IBR Submission Details
NIBRS data submissions address crime incidents and all the elements associated with them, e.g., offenses, victims, offenders, property loss, clearances, and arrestees. The Group A Incident Report is used to report all information about Group A Offenses within six categories: incident (administrative), offense, property, victim, offender, and arrestee. Each of these categories is in the Help IBR Submission Links.
In most cases, an initial Group A Incident Report will contain incident (administrative), offense, property (if applicable), victim and offender information. Details concerning one or more arrestees may also be included if apprehensions were made by the time the initial report submitted. However, in many cases, arrests will be made after the initial report and the arrestee information will be submitted as "update" to the initial incident report. If an arrest involving a Group A offense occurs for a crime not previously reported to the UCR program (e.g., an "on view arrest") then, of course, all applicable data should be submitted.
Sometimes applications for warrants are made without the police being notified of the details of the crime, e.g., "Bench Warrant" situations. Insofar as possible, when arrests for Group A offenses are made under these circumstances, the information regarding the offenses should be obtained and reported in Group A Incident Reports.
The Group B Arrest Report is used to report data concerning each arrestee for a Group B offense. The report is comprised of selected data, which describes the arrestee and the circumstance of the arrest. See The Group A UCR Offenses Codes Link, The Group B UCR Offense Codes Link and in the UCR Download Area the NIBRS Statute Cross-Reference Link for more information on the offenses.
Definition of an Incident
An "incident" is defined for NIBRS reporting purposes as one or more offenses committed by the same offender, or group of offenders acting in concert, at the same time and place.
"Acting in concert" requires that the offenders actually commit or assist in the commission of the crime(s). The offenders must be aware of, and consent to, the commission of the crime(s); or even if no consenting their actions assist in the commission of the offense(s). This is important because all of the offenders in an incident are considered to have all of the offenses in the incident. If one or more of the offenders did not act in concert, then there is more than one incident involved.
"Same time and place" means that the time intervals between the offenses and the distance between the locations where they occurred were insignificant. Normally, the offenses must have occurred during an unbroken time duration and at the same or adjoining location(s). However, incidents can also be comprised of offenses which by their nature involve continuing criminal activity by the same offender(s) at different times and places, as long as the activity is deemed to constitute a single criminal transaction.
Because it is not possible to provide instructions that will cover all of the possible situations that might occur, in some cases the reporting agency will have to use it's best judgment in determining how many incidents were involved.

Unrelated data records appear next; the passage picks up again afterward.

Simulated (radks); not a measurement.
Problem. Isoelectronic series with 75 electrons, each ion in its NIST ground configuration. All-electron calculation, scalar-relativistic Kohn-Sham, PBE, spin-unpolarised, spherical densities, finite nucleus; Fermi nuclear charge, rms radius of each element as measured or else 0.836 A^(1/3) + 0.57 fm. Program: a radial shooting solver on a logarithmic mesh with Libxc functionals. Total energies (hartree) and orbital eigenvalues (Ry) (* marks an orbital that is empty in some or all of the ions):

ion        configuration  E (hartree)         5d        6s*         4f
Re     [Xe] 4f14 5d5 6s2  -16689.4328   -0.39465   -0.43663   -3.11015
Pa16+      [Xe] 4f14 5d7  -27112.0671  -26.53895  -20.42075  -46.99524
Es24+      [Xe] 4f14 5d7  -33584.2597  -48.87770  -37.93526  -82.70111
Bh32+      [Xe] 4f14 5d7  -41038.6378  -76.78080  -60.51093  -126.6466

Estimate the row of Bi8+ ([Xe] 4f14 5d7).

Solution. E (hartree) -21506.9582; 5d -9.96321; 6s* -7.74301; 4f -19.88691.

Example (1): Two offenders robbed a bar. The Bartender was forced at gunpoint to surrender money from the cash register. The robbers also took money and jewelry from three customers. One of the robbers, in searching for more customers to rob, found a female customer in the rest room and raped her there outside of the view of the other offender. When the rapist returned, both robbers left. There were two incidents, one involving forcible rape, because the offenders weren't "acting in concert" in both offenses.
Example (2): Same situation as Example (1), except that the rape occurred in the bar and the other offender told the rapist to stop and only rob the victim. There was only one incident with two offenses, e.g., robbery and forcible rape. Although the other robber did not consent to the rape, by displaying a gun he prevented someone coming to the victim's assistance and thereby assisted in the commission of the crime.
Example (3): Over a period of 18 months, a computer programmer working for a bank manipulated the bank's computer and systematically embezzled $70,000. The continuing criminal activity constituted a single "incident" involving the crime of embezzlement.
In the reporting of data to the state and the national UCR Program, it is first necessary to classify appropriate offenses within an incident into the Group A or Group B offense categories as defined by NIBRS. This practice ensures that offenses with different titles under state and local law or United State Titles and Statutes are considered and appropriately counted in UCR. All criminal offenses of law will be classified as either Group A or Group B in NIBRS. Both incidents and arrests are to be reported for Group A offenses, while only arrests are reported for Group B offenses.
Crimes Against Persons, Property and Society
NIBRS offenses are divided into three categories: "Crimes Against Persons", Crimes Against Property" or "Crimes Against Society". "Crimes Against Persons" are those whose victims are always "Individuals", e.g., murder, forcible rape, assault. The object of "Crimes Against Property" is to obtain money, property, or some other benefit, e.g., robbery, bribery, burglary. "Crimes Against Society" represents society's prohibition against engaging in certain types of activity, e.g., gambling. prostitution, or drug violations.
For counting purposes, one offense is counted for each victim of a "Crime Against Persons"; one offense is counted for each distinct operation for "Crimes Against Property" (except motor vehicle theft, where one offense is counted for each stolen vehicle); and one offense is counted for each "Crime Against Society".